Gary Schwartz

President

New Immigration Policy for New-to-Credit

Abstract: Canada’s immigration system is undergoing a structural reset: lower and more stable permanent resident targets, a reduction in temporary residents to below five percent of the population, sharper occupation-based Express Entry categories, tighter integrity controls, and faster processing for high-impact talent. For lenders, this shift moves the market from volume-driven demographic growth to more targeted, skill-aligned inflows. The result should be clearer risk signals, improved borrower quality in key sectors, and a need for more precise underwriting frameworks for newcomers.

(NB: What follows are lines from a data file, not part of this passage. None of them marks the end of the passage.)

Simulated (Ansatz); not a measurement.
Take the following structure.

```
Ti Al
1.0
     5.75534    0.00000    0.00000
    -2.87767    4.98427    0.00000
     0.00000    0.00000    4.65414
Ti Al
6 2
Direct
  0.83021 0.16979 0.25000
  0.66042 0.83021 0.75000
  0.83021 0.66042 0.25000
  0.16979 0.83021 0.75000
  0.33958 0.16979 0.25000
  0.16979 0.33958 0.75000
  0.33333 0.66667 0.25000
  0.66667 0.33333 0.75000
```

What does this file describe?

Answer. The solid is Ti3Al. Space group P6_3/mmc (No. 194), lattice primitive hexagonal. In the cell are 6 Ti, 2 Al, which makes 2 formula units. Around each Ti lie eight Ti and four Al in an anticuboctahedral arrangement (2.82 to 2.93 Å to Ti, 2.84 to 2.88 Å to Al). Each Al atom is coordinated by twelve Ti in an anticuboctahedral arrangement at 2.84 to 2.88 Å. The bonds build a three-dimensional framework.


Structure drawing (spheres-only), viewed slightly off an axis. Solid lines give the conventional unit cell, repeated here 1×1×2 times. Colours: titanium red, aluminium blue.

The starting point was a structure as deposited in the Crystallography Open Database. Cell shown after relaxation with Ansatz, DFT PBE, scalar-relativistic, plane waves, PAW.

What This Means for Lending

I was privileged to be invited to hear the Honourable Lena Metlege Diab, Minister of Immigration, Refugees and Citizenship outline the government’s updated framework. And here it is in a nutshell:

Permanent resident levels are being stabilized. The temporary resident population, including international students and temporary foreign workers, is being reduced to below five percent by 2027. Express Entry is being refined to prioritize healthcare professionals, skilled trades, engineers, researchers, transport workers and certain senior managers. Graduate and PhD students are being favoured, while overall student volumes remain capped. Visa integrity and asylum rules are being tightened. At the same time, high-priority economic talent is being processed more quickly.

We all know that immigration and lending markets are closely linked. Newcomers require housing, transportation, credit cards, insured mortgages and business capital. Financial institutions must assess borrowers who often lack Canadian credit history, present foreign income documentation and operate within defined visa timelines.

When immigration volumes rise quickly, demand expands but underwriting complexity increases. Visa duration, employment continuity and permanent residency probability become central credit variables.

This new framework changes those dynamics. Why?

  1. Incoming cohorts will be more concentrated in higher-skill and higher-wage occupations. Healthcare workers, tradespeople and engineers typically present stronger income trajectories and employment stability. That can improve portfolio performance, provided lenders properly account for credential recognition and sector-specific employment risk.
  2. Temporary status now carries clearer boundaries. The government has reinforced that temporary residence is not an implicit path to permanence. Lenders must differentiate between short-term status holders and those in defined economic streams with credible residency pathways. Immigration category should become a structured input in underwriting.
  3. Integrity reforms intersect directly with fraud management. Stricter visa screening and documentation controls improve the reliability of immigration status as a risk variable. That does not remove fraud risk, but it enhances the quality of data available to lenders.
  4. Access to credit remains essential for integration. A newcomer without access to responsible credit products struggles to build financial stability. The objective should not be to restrict access, but to align it more precisely with employment sector, income stability and residency trajectory.
  5. This shift should reduce volatility. Housing markets may experience less demand pressure from temporary inflows. Income profiles of new permanent residents may be more predictable. That stability benefits credit modeling.

Immigration policy functions as economic infrastructure. A more targeted framework should allow lenders to extend credit with greater discipline and greater confidence.

Canada is not closing its doors. It is narrowing its focus. For lenders, that shift demands sharper underwriting, better data integration and a more precise approach to serving those who are new to Canada.


Five Key Insights

  1. Targeted Inflows Improve Predictability
    Occupation-specific immigration streams create clearer income and employment signals for underwriting.
  2. Temporary Status Requires Differentiation
    Not all newcomers carry the same residency risk. Immigration category should be a structured credit variable.
  3. Integrity Reforms Support Fraud Mitigation
    Stronger visa and asylum controls improve documentation reliability for KYC and identity verification.
  4. Higher-Skill Cohorts Strengthen Credit Profiles
    Concentration in healthcare, trades and technology may improve long-term portfolio quality.
  5. Access to Credit Remains Central to Integration
    A disciplined immigration system should lead to more structured, not more restrictive, newcomer lending.